Community / News / 17th June 2020
Spike in NSW RFS volunteer numbers
Last summer’s devastating fire season in Australia has sparked an increased interest in volunteering for the NSW Rural Fire Service (RFS).
While there has been significant uptake in RFS volunteers in the areas directly affected by bushfire, locally, numbers in the Castlereagh Zone have also continued to rise.
In the Warrumbungle Shire, 1060 volunteers work across 40 brigades, with about 10 new volunteers joining the ranks since October.
Castlereagh Zone district manager, Inspector Corey Philip, said there had been a steady rise of new members.
“If there is a high visibility event within the area, like what we had locally with the Sir Ivan and Wambelong bushfires, it creates interest for people to join up,” Ins. Philip said.
“Most of those people are part of the area who were impacted - and because they were affected, they wanted to be a part of their local brigade, but otherpeople are just wanting to volunteer and lend their support to the RFS.”
Ins. Philip said now, during the non-bushfire danger period, was an ideal time for people to sign up.
However, he stressed that volunteering was not just limited to fire-fighting.
“In our support brigade, we have different units that people can volunteer, including communications, catering and incident management support.
“People can also still be involved in their local brigade in administration roles as well.
“It’s a great way to get leadership experience and work as part of a team and part of a community.”
For Coonabarabran resident, Doug Rawnsley, the decision to join the RFS came about over the past summer, although the seed was planted much earlier on.

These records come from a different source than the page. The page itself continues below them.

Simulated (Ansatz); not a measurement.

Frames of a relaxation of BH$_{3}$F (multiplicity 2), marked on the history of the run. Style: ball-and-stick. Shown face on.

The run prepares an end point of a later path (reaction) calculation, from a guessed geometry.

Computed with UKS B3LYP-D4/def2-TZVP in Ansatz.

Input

“When I was a little boy, I lived in Petersham, and every Christmas the firies would come down and bring lollies and gifts and we would get to sit in the engines - I’ve never forgotten that,” Mr Rawnsley said.
“Life goes on from there, but it wasn’t until I was working for Gulf Western down at Tahmoor and Bargo last year that I saw what the RFS really do.
“I thought, I live in a country town that had a fire in 2013 and thought, wake up to yourself and smell the roses - so I came back and made some enquiries about joining the RFS.”
Mr Rawnsley has recently completed the online training requirements of becoming a RFS volunteer and is keen to put his newfound knowledge into practice with hands-on training.
“It’s been very fulfilling learning something that was beneficial to here, to my neighbours and my community,” he said.
“And when you look around the fires and the fires we had late last year, they weren’t big, but they were big enough to cause problems, I thought I’d like to be a part of that team.
“Everyone has been very helpful, guiding me through the process, and no questions are off limits.
“First you learn, then they show you...so I’m looking forward to learning some more.”